All indexes generated a rally on Thursday that threatened to disrupt the beginning of the correction. That rally was negated on Friday with lower lows but it does make last Thursday's highs pivotal resistance at this time (in the DOW at 30951, in the SPX at 3820 and in the NASDAQ at 13507). If those highs are broken, this evaluation will "go out the window".
Evidently the week will pivot on Wednesday after the AMZN and GOOGL reports are announced Tuesday evening. The Jobs report comes out on Friday but the last one did not have a positive impact so it is unlikely this one will. The ISM index report comes out on Monday but it too did not have much of an impact last month and the same is likely to apply to this one. Probabilities favor the bears this week.

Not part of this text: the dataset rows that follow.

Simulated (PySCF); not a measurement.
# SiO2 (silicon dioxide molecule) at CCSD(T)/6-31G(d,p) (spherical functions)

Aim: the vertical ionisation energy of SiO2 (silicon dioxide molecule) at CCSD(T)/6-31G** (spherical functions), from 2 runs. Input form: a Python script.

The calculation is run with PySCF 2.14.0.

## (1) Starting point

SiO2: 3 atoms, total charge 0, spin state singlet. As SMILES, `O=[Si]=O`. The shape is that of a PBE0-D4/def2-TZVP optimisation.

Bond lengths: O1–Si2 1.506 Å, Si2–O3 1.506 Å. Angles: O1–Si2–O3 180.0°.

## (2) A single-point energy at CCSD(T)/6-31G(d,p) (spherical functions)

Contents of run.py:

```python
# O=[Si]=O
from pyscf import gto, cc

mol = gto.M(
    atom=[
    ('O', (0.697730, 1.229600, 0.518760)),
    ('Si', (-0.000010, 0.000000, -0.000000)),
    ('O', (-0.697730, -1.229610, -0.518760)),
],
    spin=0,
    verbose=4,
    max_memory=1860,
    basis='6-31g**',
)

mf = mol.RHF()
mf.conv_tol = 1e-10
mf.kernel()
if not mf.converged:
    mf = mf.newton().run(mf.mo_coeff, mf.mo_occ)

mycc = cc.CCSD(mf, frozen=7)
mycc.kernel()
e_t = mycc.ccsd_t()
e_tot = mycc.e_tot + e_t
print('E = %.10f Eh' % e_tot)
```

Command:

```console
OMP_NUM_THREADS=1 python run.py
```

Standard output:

OIL continued to idle as the traders await new news. Oil closed at 52.20 and when added to the 3 previous weekly closes at 52.24, at 52.36 and at 52.27, it is clearly evident that neither the bulls nor the bears have any kind of an edge at this time. It must be noted though, that when looking at the daily closing chart, there is a potentially bullish triangle or flag formation in place and therefore there is a slightly higher probability of a breakout than a breakdown. To the upside, any daily close above 52.85 could now get the domino effect to the upside, while a daily close below 52.20 (Friday's close) could do the same for the downside. Nonetheless, the formation itself favors the bulls slightly. Either way and after 4 weeks or idling, it does suggest that something of consequence will happen this week or at the latest the next. The upside objective of a breakout above 52.85 would be a rally up to the $55 level while a close below 52.20 would be 49.10. Neither side has a probability rating for this week.
DOLLAR generated a green weekly close. It was not indicative given that nothing was broken. The traders seem to be waiting for a catalyst to get it moving higher or lower. Any weekly close above 90.77 would suggest a rally up to the 92.81 level, while any weekly close below 89.94 would suggest a drop down to 89.07. Right now and like with Oil, neither side has a probability rating for this week.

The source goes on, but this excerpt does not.